A leaked draft that was seen and first reported by Politico a few weeks back suggests that the European Commission is about to dramatically change the SEP and FRAND ecosystem in the European Union, making it more complex and difficult, and hurting some of its own major IP players such as Ericsson and Nokia, among others.
The proposal looks like a train wreck driven by two major time frames. One is World IP Day, April 26, which has been cited as the launch date for the proposal. The second, more pressing date is the latter half of 2024, when the European Union is set to hold elections.
IP, SEP, and FRAND
Intellectual Properties, Standard Essential Patents, and FRAND (Fair, Reasonable, And Non-Discriminatory licensing) are some of the most complex topics surrounding technological innovation.
Let’s take WiFi, Bluetooth, or 5G as examples. Some companies invest in technologies in very early stages to help co-invent major standards and later offer them to others as a part of FRAND. Everyone who wants to implement one of those standards has to agree and pay a FRAND license rate to a patent holder.
The European Commission plans to establish a new center within the European Union Intellectual Property Office (EUIPO). In this EUIPO-based competence center, right holders will be required to register patents they consider as standard essential. This mandatory step will add a new layer of complication to a new process. The changes also include a new mechanism for disclosing information about existing licenses and public awareness of existing SEP case law. Though its name might suggest so, EUIPO office does not actually have the workforce or expertise to house such a competence center.

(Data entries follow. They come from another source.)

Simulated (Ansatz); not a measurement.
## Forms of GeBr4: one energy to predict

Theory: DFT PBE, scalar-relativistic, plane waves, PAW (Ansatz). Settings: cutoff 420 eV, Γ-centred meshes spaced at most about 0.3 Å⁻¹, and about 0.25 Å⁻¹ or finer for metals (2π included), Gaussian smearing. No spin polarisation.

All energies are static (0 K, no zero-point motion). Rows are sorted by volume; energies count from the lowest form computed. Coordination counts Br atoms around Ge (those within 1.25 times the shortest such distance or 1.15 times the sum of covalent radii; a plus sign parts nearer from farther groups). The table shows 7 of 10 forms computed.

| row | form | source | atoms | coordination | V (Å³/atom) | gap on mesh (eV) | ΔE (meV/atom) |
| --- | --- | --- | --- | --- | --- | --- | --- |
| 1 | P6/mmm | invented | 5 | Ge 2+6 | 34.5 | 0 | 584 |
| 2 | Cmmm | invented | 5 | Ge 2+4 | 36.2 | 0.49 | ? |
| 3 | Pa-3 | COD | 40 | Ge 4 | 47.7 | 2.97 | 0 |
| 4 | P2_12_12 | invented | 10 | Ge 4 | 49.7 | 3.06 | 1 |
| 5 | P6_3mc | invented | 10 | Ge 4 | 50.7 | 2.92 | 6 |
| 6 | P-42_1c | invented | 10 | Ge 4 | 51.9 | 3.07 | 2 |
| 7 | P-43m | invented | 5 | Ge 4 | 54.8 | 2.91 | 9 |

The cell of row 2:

The registration mandate brings back haunting memories of the introduction of the woefully misguided IEEE patent registration mechanism years ago, but in this case, the European Commission does plan to make this step mandatory.
According to the draft, every SEP contributor will have a say on setting royalty rates. If any party is unhappy, there must resort to the use of a mediation process that will be lengthy and complicated.
The most worrying part is that, when it comes to FRAND disputes, both implementers and non-implementers can ask for non-binding arbitration that will inevitably and unnecessarily delay reaching a license agreement. Technology implementers need stability to ensure the technology will be ready for implementation at a certain time. The automotive industry is the best example in which the development and life cycle of the vehicle are often six years.
US former leaders on IP Policy object to Europeans
IPWatchdog reported that the change is so unsettling that six former leaders on IP policy from the Trump and Obama Administrations urged the European Commission to reconsider its draft proposal. They contend that the proposed regulation “would unnecessarily insert the European Union Intellectual Property Office (EUIPO)—an institution that currently has no meaningful experience with patents—into one of the most complex areas of patent policy, producing delays in enforcing valid patent rights and uncertain royalty guidance that militates against the value of intellectual property rights and, in turn, European innovation.”
EU-based Nokia and Ericsson to suffer
No major SEP holders or other IP industry stakeholders were consulted in drafting the proposal, which deviates far from the norm of European Commission policymaking.
There are some indications that the draft helps some European Union-based automotive suppliers, such as Continental, who had been suggesting similar changes to the SEP regulatory framework in the past. Someone in the commission obviously has bent their ear towards this concerns, without paying any notice to the broader ramifications this proposal will have on the innovation economy and digital technology leadership of the European Union.